More envelopes in the mail, and now it is raining—extra-gray. The deluge of rejection slips makes me wonder, again, how to be good enough to get accepted. If I wanted to be more precise, I would ask how to write well enough. Somehow, it tends to get bundled up together. That's life.
As soon as I start to ask about "good enough," the question multiplies into two: How can I get good enough to be accepted, and how can I be good enough for me, write the best that I think I can write?
The first question deals with external measures. Someone else says, "Nice work, we like it," and sends an acceptance or an award or some other tangible acknowledgment or reassurance. It's easy to say that the outer reassurances are not what matters—that living up to your own idea of your own potential is far more important.
But those external measures are just that: measurable. And tangible. You can count them and say, "This is success" or "This is abject failure." It can be comforting to think that you know where you're at, where your work is at (even when it's dispiriting). Ah, you might say, but you should write for yourself—not for who might choose you. This brings us to the second line of inquiry.

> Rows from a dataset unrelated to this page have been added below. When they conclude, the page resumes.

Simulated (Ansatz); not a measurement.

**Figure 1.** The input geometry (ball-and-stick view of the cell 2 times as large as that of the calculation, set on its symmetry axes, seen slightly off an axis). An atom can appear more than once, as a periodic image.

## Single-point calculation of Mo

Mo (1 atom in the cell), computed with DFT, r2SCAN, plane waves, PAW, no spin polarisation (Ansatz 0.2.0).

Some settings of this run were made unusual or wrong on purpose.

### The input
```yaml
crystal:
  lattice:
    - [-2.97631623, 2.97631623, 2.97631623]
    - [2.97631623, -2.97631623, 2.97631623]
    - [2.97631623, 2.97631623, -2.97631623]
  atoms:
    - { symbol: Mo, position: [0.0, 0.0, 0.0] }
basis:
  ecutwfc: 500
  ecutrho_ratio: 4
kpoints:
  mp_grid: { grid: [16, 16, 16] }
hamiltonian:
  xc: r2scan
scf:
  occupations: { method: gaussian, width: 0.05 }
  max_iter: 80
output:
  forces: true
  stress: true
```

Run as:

The second question includes two dilemmas. First: How do you measure whether your best is as good as you can do? Second: You can't get there. It isn't possible—at least, not for more than about five minutes at a time. Can you imagine saying, "This is my best work, and it's the best poem I'm ever going to write?" That's more depressing than the rain.
We keep reaching for our best and hoping that we'll measure up to someone else's idea of what is best. (And I'll keep trying to figure out what that is.)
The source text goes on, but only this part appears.